A post originally shared on my old blog, Orthodox Ruminations:
Today I had an old friend, with whom I have recently reconnected with more over Facebook, ask me, “What is your goal as part of the Orthodox Church?” This prompted great thought in me as I later drove to visit a Catholic bookstore to purchase some icons. It brings to mind thediscussion of ethics from my Senior Capstone where we studied the deontological, teleological, and areteological ethics. Deontological ethics are ethics informed by rules we keep. Telelogical ethics are ethics informed by the goals we set for ourselves or as a society. Areteological ethics are ethics informed by the virtues that form us from within. I believe that the goal (teleological ethic) of Orthodoxy is union with God via the ascetic practices (a form/type of deontological ethics) which seeks to kill our flesh, our passions, and restore us to right virtue within (areteological ethics), to restore us to right living and right relationship with God. The goal of Orthodoxy for me incorporates all the ethical avenues into one ascetic cocoon that takes us in as sinners, but transforms us to one day be resurrected in new life.

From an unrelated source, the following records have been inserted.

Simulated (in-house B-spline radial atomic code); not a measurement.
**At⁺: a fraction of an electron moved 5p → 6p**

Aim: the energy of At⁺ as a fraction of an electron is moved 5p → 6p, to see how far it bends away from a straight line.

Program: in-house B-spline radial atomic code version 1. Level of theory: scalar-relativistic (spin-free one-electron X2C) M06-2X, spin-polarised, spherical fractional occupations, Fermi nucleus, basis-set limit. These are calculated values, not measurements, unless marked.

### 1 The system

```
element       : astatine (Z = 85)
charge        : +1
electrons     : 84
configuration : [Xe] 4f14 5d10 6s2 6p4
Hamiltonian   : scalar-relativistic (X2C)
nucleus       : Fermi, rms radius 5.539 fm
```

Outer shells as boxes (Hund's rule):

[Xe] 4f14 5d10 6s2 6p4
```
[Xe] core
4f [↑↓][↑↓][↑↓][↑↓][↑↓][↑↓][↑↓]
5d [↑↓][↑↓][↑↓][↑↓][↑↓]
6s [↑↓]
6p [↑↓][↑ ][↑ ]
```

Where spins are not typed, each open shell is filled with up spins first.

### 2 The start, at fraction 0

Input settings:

I, again, would say that the overall goal of Orthodoxy is union with God through what we call theosis, meaning “to be made divine”. Orthodox Wiki states of theosis, “Theosis (‘deification,’ ‘divinization’) is the process of a worshiper becoming free of hamartía (‘missing the mark’), being united with God, beginning in this life and later consummated in bodily resurrection.’ Of course we aren’t made divine as God is in His essence, but divine as we were made to be in our original glorious state. We become truly human again, which is what Christ shows us in His becoming human. Theosis is, as St. Peter said in his epistle, “putting on the divine nature”. Saint Athanasius said, “God became man that man may become god” (note the lower case g).
Now not to confuse readers unfamiliar with Orthodoxy too much we have a teaching about God’s energies and God’s essence. God’s essence is who He is, which is unknowable to us; it’s His ontology, His beingness, His ousia. It is the Numinous. His energies is manifestations of that essence. Grace itself is the energies of God which allow us to experience something of the Divine. We become like God in His energies. We become divine once again. We become Eucharistic. The real fall of man is that he ate that which he could not give thanks for. We become thankful. We take what God has made and given for our lives here on earth, along with our very lives, and offer them up in thanksgiving back to God through what we call askesis. Askesis is the practice of the spiritual disciplines like prayer, fasting, worship in the Divine Liturgy, etc. It is participating in the ascetic life to kill the Old Man, our flesh, and live from our hearts, where our true selves lie.
The goal of orthodoxy is theosis, the uniting of man with God, in holy love and holy light. It is union of the Divine with humanity. This is the goal of Orthodoxy. Orthodoxy is both internally focused, but externally present and manifested. Meaning the spiritual life is a struggle inherent in our own personal lives, but lived out and witnessed by all. Our goal is theosis, complete union with God. We are in continual repentance, and we are continually being made holy and are continually dying to the flesh. This is a struggle faced all our lives and is lived as repentance.
But we also live lives of holiness and show others the work of Christ in our lives. We do preach. We do evangelize. You don’t have 250 million adherents worldwide at this moment without evangelization. Of course our understanding of those things are vastly different than Protestants, but we do preach the Gospel and plant missions (new parishes) that feed the poor, hungry, etc. We do all of these things. Especially monastics.
However, it is by the quality of our inner lives that others see Christ. St. Seraphim of Sarov said, “Acquire the Spirit of Peace and a thousand souls around you will be saved.” This is what we do. We share with many, with all, the peace of Christ who has taken us into Himself. Our lives as St. Paul says are hidden in Christ with God. (Col.)
When we gain this inner peace from the hell that is our lives we spread that joy to others. It is participating in the grace, the energies, of God. We reinvest that grace given to us by our own askesis and spreading the light of Christ, making Him present in our mortal flesh to those around us. We become little Christs.
I’d say that this is the goal of Orthodoxy. We have the teleological goal of union with God via the deontological goal of askesis which transforms us areteologically and conforms us to the image of Christ. This is theosis. This is Orthodoxy. We are eschatological beings and Orthodoxy is an eschatological faith. This is a very short answer to a very complex question posed to me, but I hope I do it some ounce of justice. This is the Orthodox Ethic so to speak. I believe the ethics perspective paints a great picture of Orthodoxy and what it seeks to do in the human heart and mind. This is our goal; this is our ethic.
May God have mercy on us all and remember us in His Kingdom.